Carrie Preston, who is known to the masses as the fiery redheaded Merlotte's waitress from True Blood, or perhaps the suit-clad Elsbeth from The Good Wife, stars in a new VOD movie, Vino Veritas. Preston is a theatrically trained actor, so in a film like Vino Veritas, which has a heavy theatrical influence, she comfortably takes control.

Filmed in just under two weeks, "Vino Veritas is about two suburban couples - longtime best friends - who get together on Halloween night and they share wine from Peru that is made out of the skin of a blue tree frog," Preston explains. "The wine acts as a truth serum and all of their inhibitions go away and they become brutally honest, and funny, and wicked, and hilarious, and human as the film goes on."

"It's a film for grown ups about relationships and marriage and being parents and getting older. There's not a subject that doesn't get touched upon - such as religion and sexual desires. Everything gets touched upon in the movie, and I think that's kind of rare these days."

Of the film's four characters -- Lauren, her husband Phil, and their friends Claire and Ridley -- the latter pair is arguably more entertaining to watch. Though Claire appears uptight and prudish at first, her character has plenty of secrets hidden underneath her Queen Elizabeth I costume.

"I was drawn to it immediately on the page because it does have that wonderful arc and I do get to transform and show the world one face and reveal another," says Preston. She compares her character development to peeling layers off an onion, and says that she started backwards; "I looked at where I needed to end up and built the character backwards so I knew what lies to tell and secrets to keep."

Whereas Claire turned out to be the opposite of her chaste persona, Preston says with a laugh that if she were to drink some truth wine at a dinner party she would just be a more animated version of herself. "I don't know if there would be some new thing that would come out that no one has ever seen before."

Although we didn't get to speak to Preston about the upcoming season of True Blood, she did throw in a quick impression of our favorite redhead. "Arlene pretty much lays out what she's thinkin'," she says with a Southern drawl, laughing. "She doesn't hold back her opinions about things, whereas Claire is more held back, [at least] before she drinks the wine," she adds.

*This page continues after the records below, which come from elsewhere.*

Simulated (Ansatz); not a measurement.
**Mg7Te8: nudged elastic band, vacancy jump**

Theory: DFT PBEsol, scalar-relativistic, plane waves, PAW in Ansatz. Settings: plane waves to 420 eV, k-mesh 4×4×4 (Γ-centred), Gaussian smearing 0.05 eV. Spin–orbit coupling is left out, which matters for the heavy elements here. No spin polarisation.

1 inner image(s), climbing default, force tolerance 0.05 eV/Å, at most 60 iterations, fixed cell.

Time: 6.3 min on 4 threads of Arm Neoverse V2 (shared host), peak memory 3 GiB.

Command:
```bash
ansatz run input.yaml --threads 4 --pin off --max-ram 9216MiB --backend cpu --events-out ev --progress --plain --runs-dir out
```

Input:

Preston's Vino Veritas costars also have backgrounds in theater, and when you get four theater actors together, she says, it becomes easy to jump right into the work and embrace the characters and especially the language -- "and this is a film that is very much about language." Indeed the language and dialogue at times felt awkward for a film and better suited for a stage production, but the actors made this disparity pleasant to watch.

"We would talk a lot and Sarah Knight [the director] would guide us with a sure hand and we would play," says Preston about her time filming. "We would throw each other the ball and knock it right back to the next person, and it was a truly remarkable experience."